Voluntary Severance / Early Voluntary Requirement Request
The Chief Executive introduced a report which sought the Committee’s approval to the release of the Strategic Director, Regeneration and Environment. Mr Adderley had requested Voluntary Severance/Early Voluntary Retirement under the terms of the Council’s Severance Scheme.
In February 2014, Council agreed to make £9.4m savings from remodelling over two years 2015/16 and 2016/17. Additionally, in February 2015, Council agreed a further £1.5m saving from a reduction in senior management costs in 2015/16. Over the past 15 months 309 employees had left the Council. The Council had sought volunteers for severance/early retirement as part of the remodelling process.
The Regeneration and Environment strategic area included the following services: Waste and Environment, Parks and Countryside, Highways Management, Traffic and Transport, Regulation Trading Standards Environmental Health, Housing and Regeneration, Planning, Building Control and Cultural Services, Strategic Investment and business development. There were three Chief Officers who managed these areas who reported to the Strategic Director and there was a Senior Manager who had responsibility for Strategic Investment. Work had commenced on reviewing the Council’s future operating model which would consider the full range of options for delivering services in the most appropriate and cost effective way, focused on delivering outcomes for residents of Wirral in line with the approved Wirral Council Plan.
A report would be brought forward in due course setting out the options and recommendations for the Council’s Operating Model. Some changes might be delivered in the short term and some would be phased over a longer period. Whilst, still at an early stage, potential options for changes to service delivery meant that the post of Strategic Director, Regeneration and Environment might no longer be required or the duties required might be significantly different in any new delivery model. On that basis it was proposed that Mr Adderley’s request be approved as a management saving at this stage.

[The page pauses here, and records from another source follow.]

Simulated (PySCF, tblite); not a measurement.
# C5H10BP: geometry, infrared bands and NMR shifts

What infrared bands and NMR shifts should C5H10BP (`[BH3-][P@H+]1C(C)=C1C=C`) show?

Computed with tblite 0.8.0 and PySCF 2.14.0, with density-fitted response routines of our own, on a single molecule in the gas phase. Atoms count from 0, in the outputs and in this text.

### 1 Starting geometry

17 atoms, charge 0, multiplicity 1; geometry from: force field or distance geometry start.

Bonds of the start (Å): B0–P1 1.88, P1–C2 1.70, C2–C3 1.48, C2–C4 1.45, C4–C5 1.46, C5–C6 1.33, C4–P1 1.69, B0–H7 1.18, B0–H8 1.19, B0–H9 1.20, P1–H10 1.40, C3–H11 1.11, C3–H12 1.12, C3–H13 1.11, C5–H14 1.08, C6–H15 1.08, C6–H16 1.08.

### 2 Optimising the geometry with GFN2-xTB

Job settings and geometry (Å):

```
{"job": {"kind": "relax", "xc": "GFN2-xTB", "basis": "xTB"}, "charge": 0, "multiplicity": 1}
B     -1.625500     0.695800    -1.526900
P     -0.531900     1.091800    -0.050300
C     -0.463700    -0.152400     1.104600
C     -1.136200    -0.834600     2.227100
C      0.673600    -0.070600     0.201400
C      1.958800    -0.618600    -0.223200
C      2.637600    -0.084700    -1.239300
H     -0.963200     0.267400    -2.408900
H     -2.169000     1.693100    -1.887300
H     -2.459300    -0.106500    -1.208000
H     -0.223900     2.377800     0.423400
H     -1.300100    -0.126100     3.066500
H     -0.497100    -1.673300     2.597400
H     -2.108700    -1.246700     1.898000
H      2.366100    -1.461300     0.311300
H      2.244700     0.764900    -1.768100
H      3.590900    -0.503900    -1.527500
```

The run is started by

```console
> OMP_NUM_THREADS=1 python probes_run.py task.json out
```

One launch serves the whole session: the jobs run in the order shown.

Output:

If agreed, an interim structure would be required and it was proposed that the Council’s Head of Asset Management / Assistant Chief Executive, David Armstrong, took line management responsibility for posts currently reporting to the Strategic Director, Regeneration and Environment. There were no additional costs associated with this arrangement.
Under paragraphs 5e and 10d and e, Part 3, Schedule 4A, Part 1 of the Scheme of Non-Executive Delegation of Functions to Officers (set out in the Council’s Constitution), the Chief Executive had delegated authority to approve the request and interim structure. However, in view of the seniority of this post, it was considered appropriate for the request to be considered by this Committee. This was consistent with paragraph 7 of the above mentioned Scheme of delegation which stated, ‘In deciding whether or not to exercise such delegated powers, the Directors should consider whether to consult the appropriate committee Chair and have regard to their views. Officers shall always be entitled to refer matters for decision to the appropriate member body or council where they consider it expedient to do so.’
The report gave details of the severance payment entitlement and the Acting Head of Human Resources and Organisational Development also detailed the approximate cost to the Council of the early release of pension which was £207,000 as a one off payment or £228,000 if paid over five years. This was paid to Merseyside Pension Fund.
The salary saving from deletion of this post would be £150,675 per annum including on-costs.
Responding to comments from Members, the Chief Executive stated that the new operating model for the Council should be ready by October so that discussions on this would be had before Christmas. There would be a relatively short period of time when the interim structure would be in place. Those post holders who would report to David Armstrong in the interim were capable people who could maintain service continuity and delivery during the interim period.
Members considered both direct and indirect implications of approving the request.
Members expressed their sadness at the impending departure of Mr Adderley as he was a highly regarded officer with the Council. There would be a need to ensure the momentum of economic regeneration was maintained.
Councillor Gilchrist expressed his disagreement with the Chief Executive’s recommendation. He was thankful to Mr Adderley for the numerous regeneration projects which had been kept ‘alive’ by his tenacity during the economic recession but he could not agree with the Early Voluntary Retirement request.
Councillor P Davies stated the Committee needed to base its decision upon the business case which the Chief Executive had made. There would be a significant saving in this senior management post and he acknowledged the need to make sure David Armstrong’s interim role was as short as possible. He expressed thanks to Kevin Adderley for the first class job he had undertaken with the authority but acknowledged that there were other opportunities he wished to pursue. He suggested that the Committee records its appreciation for the huge contribution Kevin Adderley had made to the authority and that the request should be agreed. Other members of the Committee echoed the thanks to Mr Adderley expressed by Councillor P Davies.
On a motion by Councillor P Davies, seconded by the Chair, it was –
Resolved (7:1) - That this Committee approves the request for Voluntary Severance / Early Voluntary Retirement made by Mr Kevin Adderley.